Table VI: Water desalination plant specification [29].
Unit Amount
SWRO Desalination
Capex €/(m3∙a) 2.23
Opex % of capex per annum 4.3
Lifetime years 30
Electricity consumption kWh/m3 3.0
Water efficiency % 45
Water storage
Capex €/(m3a) 0.0074
Opex % of capex per annum 1.5
Lifetime years 30
2.1.5 Oxygen
In case of a potential market, oxygen, as a byproduct
of electrolysis, can have a very important role in the final
cost of produced SNG. The market price of oxygen for
industrial purposes can be up to 80 €/tO2 [10]. It might be
too optimistic to assume that all the produced oxygen
would be sold for this price. Moreover, in case of a
potential market, oxygen storage and transportation costs
have to be applied. To have a rough assumption,
considering all these effects, there is no benefit from
oxygen in the base scenario. The projection of maximum
20 €/tO2 benefit from oxygen has been studied.
2.2 LNG VALUE CHAIN
Hybrid PV-Wind plants and PtG facilities need the
highest rate of FLh to minimize the levelized cost of
energy (LCOE) to produce SNG. There are limited places
in the world with such high FLh (see Fig. 2) which can act
as an interminable NG reserve. Like NG reserves, these
places are not always near consumption areas. For
distances of more than 2000 km, LNG transportation is
cheaper than NG pipelines [30]. In this research Japan,
which has the highest LNG demand and price in the world
[31], has been chosen as the target market. The selected
place of SNG production is Argentina (see Fig. 2). Due to
the large distance between these two countries (approx.

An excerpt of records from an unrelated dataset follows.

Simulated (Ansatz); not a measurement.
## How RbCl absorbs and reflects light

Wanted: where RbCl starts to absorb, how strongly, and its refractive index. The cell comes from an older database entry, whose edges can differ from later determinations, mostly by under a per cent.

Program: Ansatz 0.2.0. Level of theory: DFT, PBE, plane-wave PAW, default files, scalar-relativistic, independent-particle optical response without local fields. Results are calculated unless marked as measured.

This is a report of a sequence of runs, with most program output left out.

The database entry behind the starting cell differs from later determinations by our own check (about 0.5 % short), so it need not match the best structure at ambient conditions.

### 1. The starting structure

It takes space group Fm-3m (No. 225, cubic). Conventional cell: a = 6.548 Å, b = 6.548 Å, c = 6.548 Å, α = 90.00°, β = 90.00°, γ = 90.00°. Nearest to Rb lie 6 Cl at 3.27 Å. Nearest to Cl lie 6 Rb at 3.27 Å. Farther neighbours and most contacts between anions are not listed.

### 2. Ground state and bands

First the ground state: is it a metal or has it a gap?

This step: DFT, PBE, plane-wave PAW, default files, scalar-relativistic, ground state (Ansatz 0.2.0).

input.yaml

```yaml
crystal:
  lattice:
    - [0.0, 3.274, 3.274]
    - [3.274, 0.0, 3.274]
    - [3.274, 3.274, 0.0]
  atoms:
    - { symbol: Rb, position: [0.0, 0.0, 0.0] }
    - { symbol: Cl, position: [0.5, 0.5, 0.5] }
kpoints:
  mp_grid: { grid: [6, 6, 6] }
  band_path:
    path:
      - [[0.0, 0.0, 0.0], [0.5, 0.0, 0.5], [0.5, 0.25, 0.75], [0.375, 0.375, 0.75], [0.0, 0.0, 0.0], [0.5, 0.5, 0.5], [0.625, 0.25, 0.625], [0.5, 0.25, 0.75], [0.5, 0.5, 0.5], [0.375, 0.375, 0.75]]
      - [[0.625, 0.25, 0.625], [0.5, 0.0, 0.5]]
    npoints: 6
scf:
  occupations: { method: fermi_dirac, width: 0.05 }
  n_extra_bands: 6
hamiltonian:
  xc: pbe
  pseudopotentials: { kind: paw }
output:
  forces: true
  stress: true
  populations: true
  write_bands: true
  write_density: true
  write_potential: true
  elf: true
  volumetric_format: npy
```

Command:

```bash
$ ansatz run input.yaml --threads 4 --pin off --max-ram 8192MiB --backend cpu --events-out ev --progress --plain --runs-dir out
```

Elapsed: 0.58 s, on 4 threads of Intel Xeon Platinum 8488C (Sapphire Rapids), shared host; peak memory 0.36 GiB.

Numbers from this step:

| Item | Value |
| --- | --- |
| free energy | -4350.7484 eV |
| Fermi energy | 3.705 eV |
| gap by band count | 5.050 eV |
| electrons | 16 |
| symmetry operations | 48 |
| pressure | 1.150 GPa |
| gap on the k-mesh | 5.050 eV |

17,500 km) and the oceans between them, NG
transportation via pipeline is not beneficial, neither
practical; thus, LNG shipping and therefore a LNG value
chain is required.
Figure 4 shows the LNG value chain. First, NG is
cooled down to -162°C at atmospheric pressure in order to
change it to a liquid phase which has 600 times less volume
[30]. Then, it can be shipped to the destination by LNG
carriers [30]. At destination, LNG is heated up in
regasification plants [30] to change the phase to gas, so that
it can be used in the local gas grid. It is also possible to use
LNG directly as fuel in the transportation sector [32].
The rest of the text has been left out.